“Firms will continue to regard CX as a collection of continuous improvement projects until they see an irrefutable, directly attributable connection to returns.” – Forrester, Hardwire Customer Experience 2018
This is the challenge that every CX leader needs to overcome. In order to prove their value to the company, secure the budget and buy-in they need to make changes, CX leaders must demonstrate an “irrefutable” connection to business metrics. This requires a massive sea change in the metrics and strategy the profession is currently using to measure their success.
But the good news is, as Tom Mouhsain says in the Forrester report cited above, “there is sufficient auditable evidence to link CX to all of the major financial performance drivers that determine profit — and ultimately to the return on shareholder equity.”
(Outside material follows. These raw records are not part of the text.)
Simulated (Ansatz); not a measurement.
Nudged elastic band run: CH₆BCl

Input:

It’s a big challenge, but with the right strategy, and the right data collection abilities, it’s no longer insurmountable. CX can be tied to the financial goals of your business.NPS can’t be your North Star
Traditional CX metrics like customer satisfaction, customer effort and NPS are not directly tied to making money moves. While these metrics can help CX and marketing teams tell descriptive stories about the state of the customer’s experience, they aren’t credible when it comes to making business decisions.
NPS was always meant to be a proxy for true customer loyalty, because we didn’t have the means to measure it before. But we’ve gotten into the habit of continually trying to improve NPS without actually asking why. Does it actually move the needle? At what point does increasing NPS have decreasing returns?
Instead of simply continuing to improve NPS, CX pros need to expand their dashboard to include financially meaningful metrics that speak directly to their impact on the balance sheet and P&L. When that happens, CX teams will be keen to talk finances, while the CFO becomes an advocate for CX due to the financial success they are driving.